Porsche converted, but the route mattered

Spa tested whether German GT3 depth still meant conversion, or whether it only meant more cars exposed to the same race.

Watkins Glen added the missing Porsche check.

That distinction matters. Porsche had two questions after Le Mans. One was broad: could its GT3 base still convert at a major 24-hour race? The other was specific: could Manthey recover from the redundancy problem exposed when Porsche’s visible Le Mans route depended on two LMGT3 cars and neither reached the podium?

The answer now has two parts.

Porsche converted at Spa through non-Manthey customer routes.

Manthey answered in IMSA, but not cleanly.


Porsche converted at Spa, but not through Manthey

The CrowdStrike 24 Hours of Spa was not a Manthey correction.

Porsche’s Spa Pro group ran through Lionspeed GP, Schumacher CLRT and Boutsen VDS, not Manthey. The Porsche Spa dossier lists 15 authorised Porsche entries, with the Pro cars entered by those teams.

That does not weaken the result. It stops the result from doing the wrong job.

The official classification records the #80 Lionspeed GP Porsche as the winner, with the #22 Schumacher CLRT Porsche fourth and the #2 Boutsen VDS Porsche eighth.

The win carries extra weight because #80 did not start from a clean grid slot. The amended grid listed #80 among the pit-lane starters, and the stewards confirmed the pit-lane start followed an engine replacement.

So Porsche’s Spa evidence is strong but narrow.

It proves Porsche’s sharpest GT World Challenge Europe routes could absorb damage and still convert.

It does not prove Manthey answered Le Mans at Spa. Manthey was not the Spa route.

The championship effect is real. The official Intercontinental GT Challenge manufacturers’ table puts Porsche on 92 points after three rounds, ahead of Mercedes-AMG on 84 and BMW on 67. Porsche scored 37 at Spa, while Mercedes-AMG scored 20 and BMW 14.

Porsche entered Spa nine points behind Mercedes-AMG. It left eight points ahead.

That is the clean Spa signal.

The caveat remains. Porsche did not prove that 15 entries create control. The winning evidence came from its Pro group. The #22 and #2 also made contact, with #22 receiving a five-second penalty.

The right reading is narrower and stronger.

Porsche converted at Spa through its non-Manthey Pro customer structure. That answered the broad GT3 conversion question. It did not settle the Manthey question.


Watkins Glen gives the Manthey correction

The Manthey follow-up came at Sahlen’s Six Hours of The Glen, not Spa.

The official IMSA result gives the #912 Manthey 1st Phorm Porsche the GTD win, shared by Ryan Hardwick, Richard Lietz and Riccardo Pera, with Wright Motorsports completing a Porsche one-two in class.
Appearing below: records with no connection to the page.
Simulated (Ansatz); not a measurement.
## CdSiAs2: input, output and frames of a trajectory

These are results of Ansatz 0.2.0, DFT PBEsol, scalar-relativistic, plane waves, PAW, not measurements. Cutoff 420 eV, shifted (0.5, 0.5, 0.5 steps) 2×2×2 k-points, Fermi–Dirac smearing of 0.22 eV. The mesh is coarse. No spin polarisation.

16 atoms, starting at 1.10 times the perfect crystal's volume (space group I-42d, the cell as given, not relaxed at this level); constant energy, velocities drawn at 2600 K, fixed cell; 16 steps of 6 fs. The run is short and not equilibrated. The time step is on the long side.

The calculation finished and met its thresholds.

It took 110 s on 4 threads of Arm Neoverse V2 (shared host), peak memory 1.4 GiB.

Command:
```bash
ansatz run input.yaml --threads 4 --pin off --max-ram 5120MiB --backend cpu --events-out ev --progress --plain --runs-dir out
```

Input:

That is the positive answer.

The #911 gives the tension.

Porsche says Loek Hartog was running fourth in the #911 Manthey Porsche when he made contact with the barriers at Turn 6, causing irreparable damage and ending the car’s race after two hours. The race notes support that sequence rather than complicate it: they show Hartog continuing slowly from Turn 6, stopping at Turn 7, continuing from Turn 8, and later retiring.

The publishable line is simple.

One Manthey car won GTD. The other retired after contact with the barrier from a strong class position.

The #912 told the other half of the Manthey story. Porsche says a well-timed pit stop gave the #912 enough energy to reach the finish. The race notes also list Hardwick, Lietz and Pera among the class winners, with Hardwick crediting clean race execution and Lietz saying the strategy felt uncertain but worked.

That matters more to the Le Mans carry-forward than the Spa win does.

Spa showed Porsche customer depth outside Manthey.

Watkins Glen showed Manthey could still convert, but not evenly across its two IMSA cars.

That keeps the Porsche reading disciplined. Porsche’s weekend was strong. It was not simple.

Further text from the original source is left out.